TechWhirl (TECHWR-L) is a resource for technical writing and technical communications professionals of all experience levels and in all industries to share their experiences and acquire information.
For two decades, technical communicators have turned to TechWhirl to ask and answer questions about the always-changing world of technical communications, such as tools, skills, career paths, methodologies, and emerging industries. The TechWhirl Archives and magazine, created for, by and about technical writers, offer a wealth of knowledge to everyone with an interest in any aspect of technical communications.
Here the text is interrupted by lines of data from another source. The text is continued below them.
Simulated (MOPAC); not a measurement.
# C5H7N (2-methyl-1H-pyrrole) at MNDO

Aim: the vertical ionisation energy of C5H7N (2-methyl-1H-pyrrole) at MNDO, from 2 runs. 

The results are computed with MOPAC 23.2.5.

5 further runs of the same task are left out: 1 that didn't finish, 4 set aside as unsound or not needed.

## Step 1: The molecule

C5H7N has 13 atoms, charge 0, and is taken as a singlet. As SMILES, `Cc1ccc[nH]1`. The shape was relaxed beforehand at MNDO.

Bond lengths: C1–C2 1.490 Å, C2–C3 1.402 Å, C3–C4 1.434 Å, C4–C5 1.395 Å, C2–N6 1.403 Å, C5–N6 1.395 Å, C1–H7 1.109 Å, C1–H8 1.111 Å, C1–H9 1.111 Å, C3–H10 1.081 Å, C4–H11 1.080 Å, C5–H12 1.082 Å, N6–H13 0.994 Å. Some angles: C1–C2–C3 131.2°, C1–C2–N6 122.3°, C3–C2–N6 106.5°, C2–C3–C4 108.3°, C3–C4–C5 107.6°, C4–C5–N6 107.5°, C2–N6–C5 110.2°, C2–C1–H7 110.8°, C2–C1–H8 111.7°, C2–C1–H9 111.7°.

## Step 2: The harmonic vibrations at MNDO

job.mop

Subject:Re: Unicode/ISO 10646 From:Laura Lemay <lemay -at- DEATH -dot- KALEIDA -dot- COM> Date:Fri, 25 Feb 1994 10:05:15 +0800
>I just got a flyer about a Unicode conference coming up in Tokyo. The
>flyer says, "Technical writers may also benefit," from attending. So
>far, I know that Unicode is a proposed 16-bit character encoding
>standard for information interchange. It would make communication/
>data exchange between countries, particularly the Asian and
>Pacific-Rim countries, much easier.
>Since this is the first that I have heard about it, I thought I would
>ask my fellow writer type folks, what do you know about Unicode or
I've done some minor work exploring Unicode as part of the product my
company is producing -- here's what I know:
Western computer systems use the 7-bit ASCII character set to
represent characters. ASCII, with only 256 characters, is fine for
the english language -- ASCII provides character slots for the
entire alphabet plus a whole range of special characters.
The problem results when the ASCII standard is applied to other languages.
Many languages have far more than 256 available characters. What
seems to have happened to solve this problem is that the 256-position
character set is retained, but each slot is mapped to an appropriate
character in the local language.
It works, sort of. If you've ever read asian or nordic ASCII messages on
the net, what you see if you're using a standard western ascii terminal
is a lot of garbage. Remapping the ASCII character set between languages
is fine when you're communicating homogenously in that one language. But
When a body of ascii text in one mapping shows up in someone else's mapping,
wierd characters result. All this makes it very difficult for digital
communication between languages.
Unicode was proposed to solve the problems with the limited size of the
ASCII standard. Unicode provides a 16-bit character set, which means
that instead of having only 256 slots for available characters, Unicode
provides over 65,000 slots, enough to encode most of the characters of
many the worlds' languages, as well as commonly recongized mathematical
symbols, punctuation, phonetics, and dingbats. The current Unicode
standard includes 28,000 available characters, in a book 700 pages
long (and just try finding the code sequence for a bullet in there! :)
Unfortunately, Unicode is something that everyone seems to agree is
important, but no one in implementing. I don't know of any major operating
system manufacturer that supports Unicode (if anyone does know of one,
please set me right).
As to your comment about the conference -- although as a part-time nerd I
think Unicode is way cool, as a full-time tech writer I'm not positive that
I'd get anything out of a conference on Unicode. Unicode does not
provide any insight in translating issues or even into typography, fonts or
character design -- its just a character mapping standard.